City grant for shelter at T.A. Wilson Academy ends; 22 residents say they have nowhere to go
Posted at 11:30 PM, Apr 01, 2024
and last updated 2024-04-02 06:42:13-04
  • Emergency shelter housed some 40 residents during the winter months
  • Unclear whether operator Residents in Action — selected by City to purchase T.A. Wilson Academy — will stay in the building while sale is in process
  • Videos show shelter layout and start of dismantling

(The following is a transcription of the full broadcast story)

An emotional day at T.A. Wilson Academy in Jackson as residents of the City’s temporary homeless shelter are forced to move out.

The City’s grant for a temporary solution to keep Jackson’s homeless indoors for the winter ended at midnight. It fell to Tashia Carter, CEO and Founder of Residents in Action, and her colleagues to move them out.

TASHIA CARTER: “I think we’ve all cried a couple of times — staff and the people who stay here....Yeah, it’s emotionally tolling.”

Carter says her staff have done their best to help with alternative housing. But about 22 of them, she says, still don’t know where they will be staying tonight.

Last minute fundraising was not enough to keep the shelter open.

I asked City Manager Jonathan Greene, who was on hand for the shut-down, whether the building’s future owners, Residents in Action, will be staying in the Wilson Complex…and on what terms. He says that remains to be determined.

JONATHAN GREENE: “Right now a lot of that stuff’s up in the air....Could there be an opportunity while we’re working on those things to lease the property from the City to continue operations? I could see that happening. It would take an act of City Council to make happen.”

Both Greene and Carter told me there had been outreach to other organizations to help those evicted today. But one of the most prominent — Jackson Interfaith Shelter — said they hadn’t been contacted by RiA or the City.

SHERYL SABO-GRIEVE, Director of Operations, Jackson Interfaith Shelter: “I did check with my staff — no one has heard from RiA…we don’t know what’s happening down there.”

Lack of communication notwithstanding, leaders of both agree emergency shelters are just a temporary fix. In fact, says Sabo-Grieve — who was once homeless herself — they can even make a bad situation worse.
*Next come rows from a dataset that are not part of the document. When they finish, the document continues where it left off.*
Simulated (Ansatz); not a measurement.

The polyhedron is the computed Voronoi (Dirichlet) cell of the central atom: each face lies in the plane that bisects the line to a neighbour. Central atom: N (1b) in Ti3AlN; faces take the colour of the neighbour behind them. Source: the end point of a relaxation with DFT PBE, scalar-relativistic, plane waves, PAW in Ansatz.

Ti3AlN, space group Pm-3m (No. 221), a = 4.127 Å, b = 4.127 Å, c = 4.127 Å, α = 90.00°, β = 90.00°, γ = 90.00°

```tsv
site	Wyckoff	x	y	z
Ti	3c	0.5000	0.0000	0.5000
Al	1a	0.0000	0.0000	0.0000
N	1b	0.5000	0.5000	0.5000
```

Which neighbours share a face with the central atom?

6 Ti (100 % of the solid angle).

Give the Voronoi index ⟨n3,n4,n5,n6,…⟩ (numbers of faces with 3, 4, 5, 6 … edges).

SABO-GRIEVE: “We’ll see someone that’ll be here in the Shelter, they’ll be here for a while, they’re working well, they’re doing the things that they need to do to help them get permanent housing and stability…we keep them accountable for things. And then they decide to go to one of the temporary ones and when we see them — within two weeks, within a month — because they come down here to eat — all their progress is sliding. They go back to their old ways.”

Sabo-Grieve also says after a temporary shelter has closed, or money for hotels has run out, many are back to square one.

Carter knows the homeless need more than emergency warming — and hopes funders can change their mindset.

TASHIA CARTER: “Maybe it’s thinking outside of the box to reallocate those dollars to a program like this that supports connecting people to resources and helping them get food and serving as an advocate versus just plugging them in a hotel and leaving them there to fend for themselves.”

PREVIOUS VERSION OF THE STORY:

An emotional day at T.A. Wilson Academy in Jackson as residents of the City's temporary homeless shelter are forced to move out.

The City's grant ended at midnight for what was a temporary solution to keep Jackson's homeless indoors for the winter. It fell to Tashia Carter, CEO and Founder of Residents in Action, and her colleagues to move them out of both the pallet houses and T.A. Wilson Academy Annex today, where 40-some individuals had spent the past few months.

"I think we've all cried a couple of times — staff and the people who stay here....Yeah, it's emotionally tolling."

Carter says staff have done their best to help them into alternative housing. But about 22 of them, she says, still don't know where they will be staying tonight.

"As of Friday we had 35 people that we didn't know, you know, they had expressed that they had no support and they had nowhere else to go other than to return to the street, we're down to 22 now."

Some last minute fundraising by Residents in Action did not yield enough to keep the shelter open, and the organization still has no agreement with the City even to stay in the building the City has agreed to sell them.